Sunday, April 29, 2012

The whole scoop on small-town baloney, “chorks” and more fake meat in a can.

From our News You Can Use department, a stupid mystery dude stole a jar of change collected for charity from the crappy Asian buffet on Town East Boulevard here in Mesquite. You know you’re living in a small town when this kind of baloney actually qualifies for the evening TV news in Dallas ... and they even sent an eager reporter to interview a waitress and a couple of yakky customers. Take a look for yourself.



Incidentally, this is the exact same crappy Asian buffet where Sam and I had dinner a couple of weeks ago (see post).

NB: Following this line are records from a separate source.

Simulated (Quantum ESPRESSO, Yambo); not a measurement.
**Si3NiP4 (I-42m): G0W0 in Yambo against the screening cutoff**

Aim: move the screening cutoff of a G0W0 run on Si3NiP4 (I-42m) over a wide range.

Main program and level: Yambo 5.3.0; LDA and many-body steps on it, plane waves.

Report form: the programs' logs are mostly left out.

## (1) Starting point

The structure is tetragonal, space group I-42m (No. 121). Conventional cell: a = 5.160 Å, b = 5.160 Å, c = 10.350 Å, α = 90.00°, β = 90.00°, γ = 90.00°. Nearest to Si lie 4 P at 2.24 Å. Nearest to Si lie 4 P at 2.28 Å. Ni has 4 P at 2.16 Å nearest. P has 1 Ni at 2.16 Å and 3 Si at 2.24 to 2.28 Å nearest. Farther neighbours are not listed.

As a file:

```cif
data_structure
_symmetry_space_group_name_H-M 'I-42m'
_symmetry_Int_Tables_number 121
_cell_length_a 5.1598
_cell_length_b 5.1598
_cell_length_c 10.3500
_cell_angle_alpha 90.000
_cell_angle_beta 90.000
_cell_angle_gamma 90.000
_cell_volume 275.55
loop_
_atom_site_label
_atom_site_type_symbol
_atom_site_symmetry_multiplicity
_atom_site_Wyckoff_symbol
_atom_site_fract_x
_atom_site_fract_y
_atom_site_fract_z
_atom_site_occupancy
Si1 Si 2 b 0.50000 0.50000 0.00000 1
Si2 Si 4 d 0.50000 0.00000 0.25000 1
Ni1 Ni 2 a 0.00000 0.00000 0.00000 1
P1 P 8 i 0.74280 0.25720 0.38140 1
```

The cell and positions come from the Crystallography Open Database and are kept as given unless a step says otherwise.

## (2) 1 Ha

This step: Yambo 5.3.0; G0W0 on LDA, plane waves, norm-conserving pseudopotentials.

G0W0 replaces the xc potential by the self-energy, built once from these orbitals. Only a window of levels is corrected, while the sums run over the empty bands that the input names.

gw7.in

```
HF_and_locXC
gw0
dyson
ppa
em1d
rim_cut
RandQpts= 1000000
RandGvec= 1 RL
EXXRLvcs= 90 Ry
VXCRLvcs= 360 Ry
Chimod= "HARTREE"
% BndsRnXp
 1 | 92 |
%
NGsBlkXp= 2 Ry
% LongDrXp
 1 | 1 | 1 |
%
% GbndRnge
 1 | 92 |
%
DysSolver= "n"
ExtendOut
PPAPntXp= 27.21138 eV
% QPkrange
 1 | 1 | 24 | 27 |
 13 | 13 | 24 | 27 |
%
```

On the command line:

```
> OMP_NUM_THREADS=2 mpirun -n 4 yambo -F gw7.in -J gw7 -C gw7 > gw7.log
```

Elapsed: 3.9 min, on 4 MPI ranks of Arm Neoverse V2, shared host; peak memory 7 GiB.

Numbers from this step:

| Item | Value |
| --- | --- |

And while I’m on the subject of Asian cuisine, the Howdygram is pleased to introduce a brand new utensil for your possible interest and amusement. Meet the “chork,” marketed by the Brown Innovation Group from Salt Lake City, which is basically plastic chopsticks with training wheels in case you need help to venture out of your comfort zone. Sorry, but chorks will never replace the ladle for shoveling Mongolian chicken at high speed. I’m just saying.
Breaking news! I just placed an order on Amazon.com for a case of Loma Linda “Big Franks” ... fake canned hotdogs packed in liquid that vegetarians and other weirdos are raving about from coast to coast. They’re supposed to be exceptionally tasty, practically addicting and very low fat with ZERO CARBS, which is big hoo-hah for diabetics like me. Even though it’s barely dawn here in north Texas I’ve already made exciting plans for Big Franks as soon as they get here — most likely by Wednesday — such as: 1) Big Franks on a paper plate; 2) Big Franks with a side order of sugar-free Vlasic bread & butter pickles; 3) Big Franks Foo Young; and 4) Big Franks with a Marcytini.
I love Loma Linda’s fake meat crapola and have been dining on their canned “Swiss Stakes” and “Fried Chick’n” for quite some time. A large quantity of useful gravy is included in every can and you can buy all of these whatnots on Amazon.
I should probably go back to bed for a few hours since waking up at 4 a.m. can really wreck your entire day. Thank you for reading this.